I’ve completely gone to tea. This leads to many problems in the Midwest:
a) Nobody serves fast tea, I mean, no fast-food places have hot tea
b) If a restaurant has tea, it’s usually Lipton tea bags, or Earl Grey
c) To make tea at work, I have to boil water in a microwave, and unless I bring in a pot, which I just might consider, I can only make one mug at a time
Okay, these are not major complaints, but just an indication that if you go against the grain in your culture, you’re in for a lot of work and inconvenience.

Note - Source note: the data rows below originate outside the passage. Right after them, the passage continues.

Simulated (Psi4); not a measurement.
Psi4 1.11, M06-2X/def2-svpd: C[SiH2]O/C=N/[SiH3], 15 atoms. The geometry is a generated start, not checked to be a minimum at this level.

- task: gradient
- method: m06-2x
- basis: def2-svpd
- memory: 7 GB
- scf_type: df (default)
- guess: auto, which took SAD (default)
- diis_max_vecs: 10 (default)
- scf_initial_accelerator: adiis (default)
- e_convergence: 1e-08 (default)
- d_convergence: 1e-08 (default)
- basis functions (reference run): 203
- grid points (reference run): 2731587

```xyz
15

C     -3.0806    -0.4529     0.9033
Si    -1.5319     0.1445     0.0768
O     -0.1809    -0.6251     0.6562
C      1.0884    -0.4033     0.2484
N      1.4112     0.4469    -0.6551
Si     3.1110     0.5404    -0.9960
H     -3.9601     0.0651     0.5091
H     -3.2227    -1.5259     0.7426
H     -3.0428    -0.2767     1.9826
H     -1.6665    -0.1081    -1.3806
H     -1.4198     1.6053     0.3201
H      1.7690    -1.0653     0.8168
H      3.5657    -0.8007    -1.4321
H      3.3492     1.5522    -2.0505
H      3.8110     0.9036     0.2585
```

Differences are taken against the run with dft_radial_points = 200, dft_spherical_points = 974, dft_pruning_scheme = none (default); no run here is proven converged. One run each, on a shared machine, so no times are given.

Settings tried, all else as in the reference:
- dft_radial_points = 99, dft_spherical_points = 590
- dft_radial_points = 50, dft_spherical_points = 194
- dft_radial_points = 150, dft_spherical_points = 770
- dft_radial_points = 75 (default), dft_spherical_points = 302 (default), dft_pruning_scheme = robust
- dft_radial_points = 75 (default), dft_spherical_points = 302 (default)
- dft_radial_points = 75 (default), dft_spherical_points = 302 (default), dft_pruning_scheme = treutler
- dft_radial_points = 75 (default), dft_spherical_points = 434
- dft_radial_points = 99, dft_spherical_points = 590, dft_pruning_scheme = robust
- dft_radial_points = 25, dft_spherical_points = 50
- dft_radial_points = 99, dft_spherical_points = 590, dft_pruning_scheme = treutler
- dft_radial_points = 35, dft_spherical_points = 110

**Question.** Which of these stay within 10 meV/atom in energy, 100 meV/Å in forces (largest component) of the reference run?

At home, we’re all set. Jane’s sister gave us a wonderful cast iron pot with a removable basket for the leaves. At the apartment, Jane gave me a snazzy glass pot, again with the built-in basket. I found a nice whistling teapot for heating the water, so most mornings, the tea whistle cheers things up.
At the mall, where I’m doing taxes nearly every day, there’s an immense food court, and only one place serves hot tea. I guess I should be happy there’s one.
Probably the place most Americans have tried tea is at Chinese restaurants. That particular blend is very drinkable, but I never thought to look for it. But I have begun scouting every grocery I can for their tea choices, and what to my wondering eyes should appear but “Chinese Restaurant Tea” at Copp’s. It’s only in bags, so I’m still in search of bulk leaves, but now I’ve got that great taste available.
I could write a lot more about tea, but I see some of you nodding off. Okay, set of the firecrackers — it’s Chinese New Year!